OAN Roy Francis
UPDATED 9:34 AM PT – Wednesday, February 1, 2023
Ukrainian officials have increased their public calls for F-16 fighter jets, claiming they need them to be able to defend themselves.
Soon after receiving acknowledgement from western countries, including the United States, that they will be receiving heavy battle tanks, Ukrainian officials are now calling for the U.S. made fighter jets.
The push for the fighter jets is being met with skepticism by the U.S. and allies who say that the jets would be impractical due to the considerable training that is required to operate them, as well as Russia having extensive anti-aircraft systems.
Officials say that the public campaign for the F-16’s is contradictory to the private requests made by Ukraine, since there had been no mention of the fighter jets before now.
Fighter planes have not been a top priority for Ukraine in private discussions with U.S. officials at the Pentagon and the White House over the past few months. Ukraine has been concentrating considerably more on long-range missiles, additional ammunition, air defenses, and tanks
President Joe Biden answered a question about whether the U.S. would give Ukraine F-16’s on Monday with a flat “no.”

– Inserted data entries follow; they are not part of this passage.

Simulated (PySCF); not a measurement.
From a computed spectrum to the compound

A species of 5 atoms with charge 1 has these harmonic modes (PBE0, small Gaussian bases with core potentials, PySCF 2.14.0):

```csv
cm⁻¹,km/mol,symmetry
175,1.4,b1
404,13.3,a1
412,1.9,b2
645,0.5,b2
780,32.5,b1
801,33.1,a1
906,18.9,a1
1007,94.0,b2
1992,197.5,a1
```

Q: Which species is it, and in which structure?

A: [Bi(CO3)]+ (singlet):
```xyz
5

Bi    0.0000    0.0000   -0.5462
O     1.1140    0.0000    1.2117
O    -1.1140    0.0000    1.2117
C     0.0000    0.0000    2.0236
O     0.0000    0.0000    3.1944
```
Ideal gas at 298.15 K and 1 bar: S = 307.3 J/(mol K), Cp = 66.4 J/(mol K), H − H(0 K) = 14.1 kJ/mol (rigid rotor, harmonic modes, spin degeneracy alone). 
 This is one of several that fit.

Although, when asked on Tuesday whether he would meet with Ukrainian President Volodymyr Zelenskyy while he is lobbying for the fighter jets, he said that they are going to talk soon.
The belief in Kyiv that the Ukrainians can eventually secure weapons systems that were once seen as a red line by the west appears to be a major driving force behind Ukraine’s renewed public push for the planes, which the country’s foreign minister publicly described as a “priority” on Tuesday.
“What is impossible today is absolutely possible tomorrow,” Ukrainian Defense Minister Oleksii Reznikov said on Tuesday.
“One year ago everyone rejected HIMARS and no one could imagine Abrams tanks,” another Ukrainian official had said.
Ukrainian persistence has seemingly paid off. They have so far received German and U.S. heavy tanks along with the Patriot air defense battery, which the U.S. was first reluctant to send, along with billions of dollars in military aide and supplies.
“I don’t think fighter jets are easier than ATACMS, but I believe we need to try to push,” the Ukrainian military official said. “I’m optimistic but I’m not sure it will happen tomorrow. At least people have started talking about it.”